Because I never have the right to pass up bags of free food, my ass is swollen.  I blame free cheese-laden cuisine.  While I’m a cake enthusiast, and lover of strudel, pie, donuts, cookies and candy, I control myself.  I know it could get ugly, because it has.

In ‘night Mother, Anne Bancroft’s character says, “I don’t like food — I like candy!”  I so could have played her, because I identify with people who hate food and like candy.

You’d expect anyone proclaiming to hate food to be bone thin.  Yah, but I’m not bone thin.  I don’t hate food the same as those people who get away with eating very little, those small-boned people who brag about how they forgot to eat.  How cute are they.

I always fear that the food I eat won’t metabolize properly and will just sit there turning to blubber.  I have fear of food — food anxiety.  I also resent spending energy buying, cooking  and eating food, and I hate washing dishes.  This all takes too much time.

I’d like those pills that they had on the Jetsons.  They took care of all your nutritional needs.  You simply pop one in your mouth, and off you go with your jet-fueled back pack to that shopping mall on Venus.

I was inspired to write this post after seeing my image in a dressing room mirror. Aren’t those mirrors evil?

“Is that…m-my…b-b-butt?”  I said.  Maybe I’m in denial about the amount of food I eat?

I really don’t eat much, but once I start eating, it continues until my body says it should stop, and I hate that because it thwarts my fantasy of getting away with eating just once a day.

I know I’m twisted when it comes to food – and maybe a few other things — but, I just need to eat, live and stop ragging on my butt – it’s a useless exercise.

I do have the ability to enjoy food however.  I enjoyed Chilean bass a couple of days ago.  Maybe I’ll write a post about that, and how I only decided to look at the price on the wrapping around the rest of the fish in the refrigerator after it almost killed me because it was so transporting.  It dawned on me that any fish that could do this had to be pricey.

Black Forest Cake

Published January 10, 2013 by Sandee

black forest cake

When not bothered with car alarms, subway track shovings, phlegm-splattered streets, or with being steamrolled by high-powered, well-dressed residents, I appreciate the city with a renewed vision.

On Sunday I enjoyed the break dancers on the train without worrying about getting kicked in the face by the one who does back flips.  Their music was an unusual underground club mix.  I wondered who the artist was, but didn’t want to push past passengers to ask the dancers.  So I just enjoyed looking at New York characters on the train like a wide-eyed tourist.  Usually I’d be scowling, hyperventilating, crying.

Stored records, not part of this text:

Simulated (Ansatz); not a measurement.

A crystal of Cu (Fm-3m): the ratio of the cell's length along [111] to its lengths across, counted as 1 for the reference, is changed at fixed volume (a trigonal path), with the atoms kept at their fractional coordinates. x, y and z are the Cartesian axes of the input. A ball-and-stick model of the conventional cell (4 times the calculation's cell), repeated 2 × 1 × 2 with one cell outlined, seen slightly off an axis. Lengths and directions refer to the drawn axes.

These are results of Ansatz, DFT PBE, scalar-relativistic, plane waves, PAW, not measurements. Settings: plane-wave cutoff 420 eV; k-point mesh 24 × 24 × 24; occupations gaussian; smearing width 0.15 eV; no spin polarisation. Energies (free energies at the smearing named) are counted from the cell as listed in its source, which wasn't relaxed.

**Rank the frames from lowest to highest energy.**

After Trader Joes and Fairways – both madhouses – I went to the train station without the usual threat of impending doom.  A black man sitting on a stool on the downtown side was warming up on the electric guitar.  The rhythmic pattern unfolded into Led Zeppelin’s Stairway to Heaven.  He had a nice psychedelic improvisation.  I wanted to run across the tracks to sing in accompaniment.

But you can’t have everything, right?  The conductor announced that the train wouldn’t go all the way up.  The last stop was City College.  We had to get out and wait for the next train.  Of course it was crowded.

My blood sugar tanked.  My euphoria – gone.  It dissipated into annoyance aimed at the woman who didn’t appreciate that people had gotten off at the last stop and that she now had room to move away from me.

Sapped of energy, I took the train past my usual stop to the next one because there’d be no hill.  Exhausted, I became neurotically focused on what might be wrong other than a common need to eat.

The Carrot Top bakery was on the way.  Just maybe, they would sell Black Forest Cake by the slice again.  When they had stopped selling it like this, I thought of having a Black Forest Cake party, an excuse to buy the cake without dealing with the siren call of the whole cake in my refrigerator for me to eat by myself.  What — ho!  They sold it by the slice again.

Turns out the lack of energy I had at the last leg of my trip was in my head.  I skipped home now, cake in hand.  Cake, the succor of sinners, the balm in Gilead, the rotter of *teeth bones.

*A shout out to my friend who referred to teeth as “exposed bone.”  I totally got this idea from her!

New Year’s Eve With Sandee and Company

Published January 8, 2013 by Sandee

Grammaspic_witheffects

I escaped spending New Year’s Eve in the emergency room.  My neighbor had a bleeding growth on top of his balding pate.  Oh I can talk about him here – I’m 99 percent sure he won’t read this.

I love him.  He’s eighty-something.  He has a computer – he doesn’t look or seem to be the age that he is, but when you’re eighty-something, you don’t have time to troll the web for random blog sites.  When he gives me a site address he says the entire www dot-whatever-the-hell-it-happens-to-be-dot com – cute!

I’m his secretary when he goes to Ireland.  I mind his apartment, get his mail.  I call him twice a week in Ireland to read it to him.  Piece by piece.  He gives me all kinds of instructions.  I’m on the phone with him for an hour.  Another elderly neighbor from Ireland used to mind his apartment for him.  When she found out I was doing it she says, “Oh God bless you Sandee!  I’m done with it — he thought I was his fucking secretary!”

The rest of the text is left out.